A different style of grass is growing on people in Costa Rica.
Vetiver (Chrysopogan zizanioides), a grass native to India and known for its erosion prevention qualities, is taking root in private developments and public works projects throughout the country to help weather the strongest part of the rainy season.
The plant commonly has been used in other Latin American countries to guard against landslides and flooding, and its extremely high success rate has led many to consider it a virtual “miracle grass.”
“It’s an insane grass,” said Steve Gordy ofGreengoGardensin Guanacaste. “It holds everything together and it grows in anything. It’s just nuts.”
The secret to vetiver’s strength is what lies beneath the soil. Unlike most grasses, its roots grow straight down into the ground instead of spreading horizontally. The grass grows in clumps and its roots usually reach a depth of three meters. This makes it ideal for holding soil in place and blocking the runoff of surface water.
Because the leaves do not release any seeds, vetiver is easy to control, according to Gabriela Soto of the Tropical Agronomy Research Center (CATIE). Some exotic grasses can spread rapidly and become an ecological menace, displacing native plants and trees.

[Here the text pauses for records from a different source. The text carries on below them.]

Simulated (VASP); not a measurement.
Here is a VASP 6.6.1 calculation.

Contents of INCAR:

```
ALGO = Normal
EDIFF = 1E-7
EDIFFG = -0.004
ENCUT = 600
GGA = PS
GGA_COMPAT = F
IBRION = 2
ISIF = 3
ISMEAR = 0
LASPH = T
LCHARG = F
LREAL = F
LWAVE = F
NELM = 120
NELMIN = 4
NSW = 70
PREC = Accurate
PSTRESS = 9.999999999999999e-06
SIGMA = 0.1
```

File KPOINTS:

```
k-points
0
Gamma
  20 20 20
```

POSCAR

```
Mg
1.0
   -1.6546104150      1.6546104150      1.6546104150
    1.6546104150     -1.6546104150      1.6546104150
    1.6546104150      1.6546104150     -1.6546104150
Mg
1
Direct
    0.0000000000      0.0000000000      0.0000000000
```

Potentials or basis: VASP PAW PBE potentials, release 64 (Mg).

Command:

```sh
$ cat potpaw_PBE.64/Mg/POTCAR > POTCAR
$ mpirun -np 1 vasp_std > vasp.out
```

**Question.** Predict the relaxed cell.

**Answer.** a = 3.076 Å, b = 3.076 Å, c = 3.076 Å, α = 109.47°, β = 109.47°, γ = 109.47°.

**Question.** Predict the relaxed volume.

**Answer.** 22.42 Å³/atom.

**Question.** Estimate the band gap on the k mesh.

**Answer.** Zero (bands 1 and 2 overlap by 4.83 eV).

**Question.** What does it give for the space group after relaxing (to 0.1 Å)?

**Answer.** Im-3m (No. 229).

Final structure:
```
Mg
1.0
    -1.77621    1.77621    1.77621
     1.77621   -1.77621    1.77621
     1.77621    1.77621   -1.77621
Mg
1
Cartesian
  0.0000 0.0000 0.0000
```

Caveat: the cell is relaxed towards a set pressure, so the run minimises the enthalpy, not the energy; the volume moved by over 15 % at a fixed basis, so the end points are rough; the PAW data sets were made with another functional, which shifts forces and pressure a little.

But Gordy said that with a little digging and a few tugs on the root, the grass will be removed and will not grow back until replanted.
The grass has been popular in other countries around the world but has been slow to sprout in Costa Rica.
Juan Bonilla, an engineer for the Highway Beautification and Security Association (ASECAN), blamed the grass’s tardy acceptance in Costa Rica on cultural reasons.
“It’s a lack of education,” he said. “It hasn’t been used much here because people aren’t aware of its benefits.”
ASECAN, a branch of the Ministry of Public Works and Transportation (MOPT), has recently planted experimental plots of vetiver along highways throughout the country, and it is proving successful in holding back landslides.
The public works group is planting 3,200 more plants in Socorro, a neighborhood in Santo Domingo, north of San José, where a landslide buried a car and killed two people last year. This project was expected to be completed as of today, June 12.
“This stuff works really well, and I think once people see the results, they will start to use it more,” Bonilla said.
While vetiver has proven extremely useful in warm climates, its effectiveness in colder areas has not been tested extensively.
One of the reasons for the roadside plot in Socorro, where the temperature is cooler, is to determine the feasibility of completing a large scale project in Cinchona, an area with a similar climate and a zone ravaged by the January 8 earthquake.
Bonilla doesn’t anticipate any problems in Socorro, and he hopes to start a project in Cinchona before September and October, the rainiest months.
While vetiver is just starting to sprout in the Central Valley, developers outside of San José are not surprised by public officials’ new obsession.
Doug Stern, a managing partner at Tierra Pacifica in Guanacaste, has used the “miracle grass” at his development for five years. When he arrived at the northwestern province, roads flooded often and were blocked with mud.
After planting thousands of linear meters in 2004 along roadways and riverbanks, Stern has not seen any flash flooding or erosion.
“It really is an amazing grass,” he said. “It’s a shame it took so long to discover it. I think we are all going to look back and realize how stupid we were for not having used it all the time.”